Our surmises have taken us ahead of Forman who continues thusly:

And made Mackbeth forth with Prince of Northumberland, and sent him hom to his own castell, and appointed mackbeth to prouid for him, for he wold Sup with him the next dai at night, & did soe. And mackebeth contriued to kull Dunkin, & thorowe the persuasion of his wife did that night Murder the kinge in his own castell, beinge his gueste. And ther were many prodigies seen that night & the dai before.

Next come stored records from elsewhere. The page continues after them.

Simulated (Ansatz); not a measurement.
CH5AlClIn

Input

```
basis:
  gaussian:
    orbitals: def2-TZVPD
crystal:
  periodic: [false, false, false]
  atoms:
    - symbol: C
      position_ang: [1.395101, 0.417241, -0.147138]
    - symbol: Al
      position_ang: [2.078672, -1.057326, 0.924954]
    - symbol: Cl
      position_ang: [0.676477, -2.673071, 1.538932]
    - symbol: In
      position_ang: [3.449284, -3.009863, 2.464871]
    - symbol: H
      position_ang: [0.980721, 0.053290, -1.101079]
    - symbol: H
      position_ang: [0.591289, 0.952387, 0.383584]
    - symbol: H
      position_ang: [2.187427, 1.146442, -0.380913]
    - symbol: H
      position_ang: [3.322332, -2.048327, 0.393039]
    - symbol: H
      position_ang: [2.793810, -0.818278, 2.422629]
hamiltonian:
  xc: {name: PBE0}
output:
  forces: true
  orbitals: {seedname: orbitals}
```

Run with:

With the exception of the odd phrasing surrounding the title Prince of Northumberland this summary is a very close match to the text as preserved in the Folio.  That congruence reminds us of what Shakespeare can do well.  Just as he pulled off a great piece of work about Iago’s rebellion, he once again scores pay dirt here.  The account continues to remain close with the exception of some stage business involving the daggers:

And when Mack Beth had murdred the kinge, the blod on his handes could not be washed of by any means, nor from his wiues handes which handled the bloodi daggers in hiding them, By which means they became both much amazed & affronted. the murder being knowen, Dunkins 2 sonns fled, the on to England, the [other to] Walles, to saue them selues.  They beinge fled, they were supposed guilty of the murder of their father, which was nothinge so. Then was Mackbeth crowned kinge, and then he for feare of Banko, his old companion, that he should beget kinges but be no kinge him selfe, he contriued the death of Banko, and caused him to be Murdred on the way as he Rode. The next night, being at supper with his noble men whom he had bid to a feaste to the which also Banco should haue com, he began to speak of Noble Banco, and to wish that he were ther.  And as he thus did, standing vp to drincke a Carouse to him, the ghoste of Banco came and sate down in his cheier be-hind him. And he turning A-bout to sit down Again sawe the goste of banco, which fronted him so, that he fell in-to a great passion of fear and fury, Vtteringe many wordes about his murder, by which, when they hard that Banco was Murdred they Suspected Mackbet.

This account also provides some good reportage about how Banquo’s ghost was staged.  It was not simply an invisible presence but played by an actor.  Forman concludes the account in a way that suggests a fall off in interest on his part:

Then Mack Dove fled to England to the kinges sonn, And soe they Raised an Army, And cam into scotland, and at dunston Anyse ouerthrue Mackbet. In the mean tyme whille macdouee was in England, Mackbet slewe Mackdoues wife & children, and after in the battelle mackdoue slewe mackbet.

Obserue Also howe mackbetes quen did Rise in the night, in the night in her slepe, & walke and talked and confessed all & the doctor noted her wordes.

Certainly, the observer who is clearly unimpressed with Macduff raising an army and attacking Macbeth’s castle and beheading the tyrant could also find the battle scenes that opened the play even more forgettable.  Note also how Forman circles back around to the best bits: the gratuitous killing of Lady MacDuff and her son and Lady Macbeth’s sleepwalking scene, dramatic nuggets that in many ways end the play.

Also notice what is missing:  The return of the witches at the end of Act III, and the prophecies.  Material likely added by Middleton.

Forman’s account provides fodder for endless thought about Shakespeare, his dramatic methods, and what Macbeth looked like before Middleton revised it.  We clearly gain in the department of the supernatural.  Most likely, we lost straight forward martial action and some psychological drama surrounding Duncan, Banquo and Macbeth.  Perhaps we followed Duncan’s son Donalbain to Ireland. In the Holinshed,  he kills his brother Malcolm to become king and so doing opens the way for Banquo’s son Fleance to get to the throne, thus confirming the witches prophecy--and King James’ claim to the monarchy.  If so, all of that vanished under Middleton’s red pen.  If there was more time spent in England with Malcolm at the court of the English King—Edward the Confessor (long a site of speculation, that is, that there was a scene of Edward touching for the King’s evil on stage, a scene shifted into the report we have in the Folio)—then all that is gone too.

What remains clear is that the play Middleton left us is one that was very probably much improved. Regardless of aesthetic judgments, Middleton shifted the play from being a tragedy to a tragic-comedy, a strategy that reflected the changes in taste among London’s theater audience that occurred from 1606 to 1616 (the conjectured date for Middleton’s revision).  I will discuss the nature of this change in my next blog.